For example, FIG. 5 illustrates a use case scenario 500 in which a human agent 505 refines plans for a number of users 507. In this use case, the human agent 505 may be a mentor, a teacher, a manager, etc. and the users may be students, customers, employees, etc. The human agent 505 provides an initial set of plans 510 to the AI agent 215, which may have been previously generated by the AI agent 215, or otherwise created or obtained by the human agent 505. The AI agent 215 modifies the provided plans 510, using previous progress reports and reviews from other users, to select alternative resources, remove resources, and add resources, and creates new reviewed plans 515. The AI agent 215 provides the reviewed plans 515 back to the human agent 505. Note that these reviewed plans 515 do not necessarily have customizations based on a profile 210 of one or more of the users 507. If the AI Agent 215 receives a profile 210 (not shown in FIG. 5 ) of one or more of the users 507, then that information can also be used to customize the reviewed plans 515 to the users 507.

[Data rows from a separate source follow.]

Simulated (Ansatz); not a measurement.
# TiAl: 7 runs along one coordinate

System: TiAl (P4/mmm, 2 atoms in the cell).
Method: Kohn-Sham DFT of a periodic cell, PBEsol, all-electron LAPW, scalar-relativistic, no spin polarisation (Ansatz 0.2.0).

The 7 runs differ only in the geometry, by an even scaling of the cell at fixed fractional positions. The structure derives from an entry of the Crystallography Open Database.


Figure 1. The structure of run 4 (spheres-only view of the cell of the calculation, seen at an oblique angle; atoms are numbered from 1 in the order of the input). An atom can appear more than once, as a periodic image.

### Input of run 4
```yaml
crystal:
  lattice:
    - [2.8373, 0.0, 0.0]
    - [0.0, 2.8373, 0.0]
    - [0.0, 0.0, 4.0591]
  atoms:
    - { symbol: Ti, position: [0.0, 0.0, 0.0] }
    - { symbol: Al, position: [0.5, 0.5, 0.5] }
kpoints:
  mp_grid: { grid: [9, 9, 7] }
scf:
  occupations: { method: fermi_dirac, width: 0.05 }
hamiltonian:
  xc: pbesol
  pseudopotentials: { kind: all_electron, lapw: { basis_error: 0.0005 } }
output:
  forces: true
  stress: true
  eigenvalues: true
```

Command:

In some embodiments, the human agent 505 and/or the AI agent 215 can also modify the reviewed plans 515 to customize them for the users 507. For example, if the AI agent 215 receives (e.g., from the human agent 505, or from the users 507, or from local storage) a profile 210 of one or more of the users 507 after it has already generated the reviewed plans 515, it can use the reviewed plans 515 and the profile(s) 210 to generate a new set of customized plans 520 that are customized to the users 507 and provided to the users 507 directly or via the human agent 505.
Alternatively, or conjunctively, the human agent 505 may also customize the reviewed plans 515, to generate custom plans 520. The human agent 505 may use a profile 210 or any other information that they have regarding the users 507 capabilities, interests, and performance, as well as other priorities such as curriculum and training objectives, to modify the plans. The human agent 505 may modify the reviewed plans 515 or the customized plans 520 from the AI agent 215.
After providing the customized plans 520 to the users 507, one or more of the users 507 may provide a review 310 and/or progress report 405 to the AI agent 215. The AI agent 215 uses the review 310 and/or progress report 405 to again refine the plans for that group of users 507, as well as provide future reviewed plans 515 for other groups of users.
In some embodiments, the AI agent 215 is able to create custom plans by learning from provided plans. The AI agent 215 can start creating custom plans directly. This is a learning process with training, until the AI agent 215 creates plans that are as good as the human agent 505 plans. The plans created by the AI agent 215 also benefit from the optimization and refinement process.
FIG. 6 illustrates a use case scenario 600 in which a human agent 505 only needs to define a list of topics 610 to the AI agent 215 instead of an initial set of plans 510. The AI agent 215 uses the list of topics 610 to generate a set of initial plans 615. These plans may then also be reviewed, refined, and customized in the same manner as discussed above with respect to FIGS. 3, 4, and 5 .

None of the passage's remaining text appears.